Taking Stock
Once again, we’ve clicked over into a new Financial Year. Predictably, this is the time when Sydney’s property market slows down while buyers defer decisions until after the tax bill has been delivered.
In the twenty-five years since Rosalie and I first started our business, we’ve learned to use this opportunity to reflect and forecast.
The word that best describes Sydney’s market for the first quarter of 2017 is ‘stratospheric’. Auction clearance rates through February and March climbed above 80% – and remained there, comfortably, for Q1.
In such an atmosphere, it would have been easy to miss the dark clouds of May, when the auction clearance rates began to creak under the strain and dipped down to more sobering figures in the seventy percentile, before contracting even further to mid-sixties in June.

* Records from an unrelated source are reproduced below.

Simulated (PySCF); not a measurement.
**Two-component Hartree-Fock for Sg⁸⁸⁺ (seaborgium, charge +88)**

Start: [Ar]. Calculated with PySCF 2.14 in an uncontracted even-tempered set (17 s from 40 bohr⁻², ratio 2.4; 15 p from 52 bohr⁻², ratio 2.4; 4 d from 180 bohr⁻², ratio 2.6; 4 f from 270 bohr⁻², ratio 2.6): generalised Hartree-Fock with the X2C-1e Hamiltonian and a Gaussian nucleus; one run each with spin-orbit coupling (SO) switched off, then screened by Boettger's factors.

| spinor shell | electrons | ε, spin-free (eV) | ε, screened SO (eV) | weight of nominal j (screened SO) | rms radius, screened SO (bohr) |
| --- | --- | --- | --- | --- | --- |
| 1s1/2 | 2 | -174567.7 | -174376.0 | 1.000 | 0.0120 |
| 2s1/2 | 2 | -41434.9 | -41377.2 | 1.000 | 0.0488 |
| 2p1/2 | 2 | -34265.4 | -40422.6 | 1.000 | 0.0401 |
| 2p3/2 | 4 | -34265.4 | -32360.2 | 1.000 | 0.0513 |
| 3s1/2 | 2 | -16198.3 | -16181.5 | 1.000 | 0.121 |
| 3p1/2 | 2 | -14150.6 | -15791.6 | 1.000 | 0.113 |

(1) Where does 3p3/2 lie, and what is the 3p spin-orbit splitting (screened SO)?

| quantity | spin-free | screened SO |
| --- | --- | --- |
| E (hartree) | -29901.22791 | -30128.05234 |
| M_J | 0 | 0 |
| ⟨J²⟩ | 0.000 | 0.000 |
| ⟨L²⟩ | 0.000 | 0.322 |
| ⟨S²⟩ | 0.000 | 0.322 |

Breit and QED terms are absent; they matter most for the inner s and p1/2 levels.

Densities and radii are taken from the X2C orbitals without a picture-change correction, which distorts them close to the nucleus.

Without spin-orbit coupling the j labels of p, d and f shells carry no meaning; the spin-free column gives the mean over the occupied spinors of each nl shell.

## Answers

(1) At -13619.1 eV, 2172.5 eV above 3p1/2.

The reasons for these diminishing figures were many and varied, but our analysis pinpoints the following events as the triggers for the Sydney market.
Banks put the brakes on Investors
The Australian Prudential Regulation Authority (APRA) was determined to see a slowdown in investor growth in the second half of 2017 – a stance that the APRA Chairman, Wayne Byres, was quite blunt about at the time.
Consequently, the bank lending criteria for investors changed in May, requiring a loan-to-value ratio of 80% and effectively bringing to a close the days when an investor could buy property with a 5% deposit.
We believe this was the first and most important factor in easing the Sydney property market.
“Mr Byres’ speech claimed banks and other lenders claimed to have above-average practices, but an APRA survey found that some lenders were underestimating mortgage applicants’ expenses and sometimes lacking common sense when lending to investors.”
Changes to Stamp Duty
At the beginning of June, the NSW Government announced some welcome news for first home buyers.
Despite warnings from Reserve Bank Governor, Glenn Stevens, against ‘self-defeating’ subsidies that inflate house prices, the State Government announced its intention to scrap duty on existing homes up to $650,000 and further discounts on homes up to $800,000.
These changes represent savings of up to $25,000 for first home buyers – a significant section of the market feeding demand for properties in higher price brackets.
Notably, these changes did not come into place until July 1st 2017, effectively halting any prospect of first homebuyers in that price range purchasing a property until the new Financial Year. This domino effect continued through the higher market price brackets and and left the market in suspended animation – little wonder clearance rates tumbled!
Where to from here?
We anticipate clearance rates rising moderately. Seasoned agents will adapt to shifting market conditions and can be expected to achieve better results than less experienced counterparts, primarily because our focus is on prevailing market conditions and not on selling blue sky scenarios.
Rosalie and I believe that the new Stamp Duty savings for existing home owners will be a great help to offset the downturn in investors due to stricter lending criteria.
Finally, looking to Spring, we are optimistic that the market will return to buoyant levels and that there are great opportunities for both buyers and sellers ahead.